Columns, Opinion

Let Your Hair Down: America, get some sleep

Sleep is a necessary part of human life, obviously. But what role does sleep perform in the world we live in today and how does it affect our social lives? 

Sleep’s place in society becomes more complex as the U.S. advances and reshapes overtime.The way a lack of sleep and an overworked body are glamorized in American culture is strange. We often brag about how little rest we got the night before to show off our endurance and work ethic. 

A seemingly private thing we all do, sleep can be thought of as both an escape from life’s demands and as a means of revitalizing our bodies. But because we now find ourselves in an era of 24/7 online alertness, the push to do more and sleep less has become trendier.

Adequate sleep is often referred to as unattainable for successful people, feeding into the notion that hard workers and those who truly succeed must not spend their time resting. Why is the idea of neglecting our bodies of rest idealized? 
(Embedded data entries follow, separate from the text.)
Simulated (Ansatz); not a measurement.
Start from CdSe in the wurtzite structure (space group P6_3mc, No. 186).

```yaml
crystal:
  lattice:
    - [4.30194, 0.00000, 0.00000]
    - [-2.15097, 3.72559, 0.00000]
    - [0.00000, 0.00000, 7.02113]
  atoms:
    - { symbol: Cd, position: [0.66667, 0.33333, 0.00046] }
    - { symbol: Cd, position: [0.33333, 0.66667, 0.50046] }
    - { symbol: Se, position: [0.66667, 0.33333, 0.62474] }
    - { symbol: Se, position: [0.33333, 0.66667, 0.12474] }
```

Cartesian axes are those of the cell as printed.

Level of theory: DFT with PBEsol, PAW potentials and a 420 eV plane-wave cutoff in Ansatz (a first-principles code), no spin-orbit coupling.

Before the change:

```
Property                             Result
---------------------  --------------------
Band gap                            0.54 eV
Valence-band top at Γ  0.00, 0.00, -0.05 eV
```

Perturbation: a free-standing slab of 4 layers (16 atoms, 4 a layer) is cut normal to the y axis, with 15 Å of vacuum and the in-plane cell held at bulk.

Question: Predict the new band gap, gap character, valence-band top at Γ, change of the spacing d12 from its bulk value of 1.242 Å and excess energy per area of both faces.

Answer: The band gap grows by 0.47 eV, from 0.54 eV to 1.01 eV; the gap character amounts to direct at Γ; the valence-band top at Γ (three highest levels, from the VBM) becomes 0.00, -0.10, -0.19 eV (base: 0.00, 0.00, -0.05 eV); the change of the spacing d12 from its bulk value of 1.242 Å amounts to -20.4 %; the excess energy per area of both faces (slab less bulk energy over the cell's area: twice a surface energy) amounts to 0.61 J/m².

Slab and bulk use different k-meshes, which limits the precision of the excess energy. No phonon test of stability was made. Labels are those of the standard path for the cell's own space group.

Present-day America perpetuates the idea that sleep corresponds with laziness. Somehow, today’s social structure demands that the ideal worker achieves goals without the aid of sleep, a literal human need. 

This normalizes the “all-nighter” and places admiration on the picture of an overworked individual. However, the link between success and sleeplessness is only a social stigma built by the frameworks of society’s working world and modern education system. 

Thus, judgments about a person’s work ethic and self-discipline are determined based on these measures, so a lack of sleep serves as a social indicator of how valuable an individual’s occupational role or status may be.

According to a recent study by the Sleep Foundation, only 47 percent of adults reported they feel sleepy throughout the day and many feeling so extremely sleepy that they doze off unintentionally throughout the day. 

Public health and safety is in potential jeopardy due to the misinformed ideologies of the successful workaholic who puts sleep on the back-burner in the pursuit of achievement. 

American life clings to productivity and increasingly looks down upon personal care and wellness, but we must at some point succumb to the irresistible drowsiness that daunts over us, and that is not wrong, weak or lazy. As adequate sleep becomes further and further from the norm in America, the image of success finds less and less space for sleep in its recipe.